Can I just unleash the struggle for minute, y’all, please? So far in this natural hair journey I’ve been zooming right along. I started with lots of help from Youtube and the blogosphere, finding decent products practically up front and things were great. Now that I’m branching out to experiment with new products the results are not necessarily consistent. (Which, of course, demands a very scientific method approach to determine which product it was that brought on the unfavored coiffure.) All those poorly-lit science labs flashed through my mind as I rinse out what I think is the offending product. I’m still in the shower with wet hair, but I can already tell my hair is dry and sad. Scientific method smyerrific blefid, I say. I can fix this. I throw in a coconut deep conditioning treatment that’d been on deck for trial. That’s where we begin. Looking rough.
But besides whatever hold/shine issues the products cause, I can’t get around the overall shape of my hair. I think it’s crying out for a haircut, but I also still want to wait until it’s longer. I’m only six months into this thing. Who knows how long that might last with this weird puff situation. A lady can only stand so much struggle.

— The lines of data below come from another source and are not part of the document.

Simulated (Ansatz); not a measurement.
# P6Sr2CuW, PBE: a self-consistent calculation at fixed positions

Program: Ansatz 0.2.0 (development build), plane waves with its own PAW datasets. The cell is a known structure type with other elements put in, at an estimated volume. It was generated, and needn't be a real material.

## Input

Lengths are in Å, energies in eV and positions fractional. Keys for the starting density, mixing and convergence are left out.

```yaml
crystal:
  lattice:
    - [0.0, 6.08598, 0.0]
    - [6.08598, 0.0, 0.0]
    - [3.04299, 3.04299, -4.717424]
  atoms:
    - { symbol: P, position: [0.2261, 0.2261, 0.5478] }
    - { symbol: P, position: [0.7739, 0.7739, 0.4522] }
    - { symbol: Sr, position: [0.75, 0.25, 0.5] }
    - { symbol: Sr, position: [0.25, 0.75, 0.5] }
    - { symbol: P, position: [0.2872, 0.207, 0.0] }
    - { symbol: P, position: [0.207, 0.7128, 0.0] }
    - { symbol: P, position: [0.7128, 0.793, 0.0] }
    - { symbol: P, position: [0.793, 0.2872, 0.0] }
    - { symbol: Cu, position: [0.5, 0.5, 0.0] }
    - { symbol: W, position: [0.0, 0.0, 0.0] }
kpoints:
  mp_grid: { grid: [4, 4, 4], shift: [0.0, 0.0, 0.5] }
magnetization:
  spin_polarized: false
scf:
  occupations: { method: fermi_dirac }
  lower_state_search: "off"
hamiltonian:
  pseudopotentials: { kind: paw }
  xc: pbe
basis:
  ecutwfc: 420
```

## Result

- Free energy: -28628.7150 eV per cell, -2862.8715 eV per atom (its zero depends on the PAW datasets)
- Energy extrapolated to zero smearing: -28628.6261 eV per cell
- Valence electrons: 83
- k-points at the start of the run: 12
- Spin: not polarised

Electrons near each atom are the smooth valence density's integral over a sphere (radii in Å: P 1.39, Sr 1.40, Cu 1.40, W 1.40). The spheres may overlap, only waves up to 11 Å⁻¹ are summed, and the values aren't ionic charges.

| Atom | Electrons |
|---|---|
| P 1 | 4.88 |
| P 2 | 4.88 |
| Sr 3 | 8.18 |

All that said, I shared my situation with my bestie and my mister and do you know what they both said?! Your hair looks great, they said. I don’t know what you’re talking about, they balked. So I’ll say to you what I said to them, dear readers:
When you have a bad hair day and everyone who knows you best and sees you most often says they can’t tell the difference, what does that say about the good hair days?! Am I imagining that these good hair days even exist?
Struggling with a smile, though, cause that’s how I do.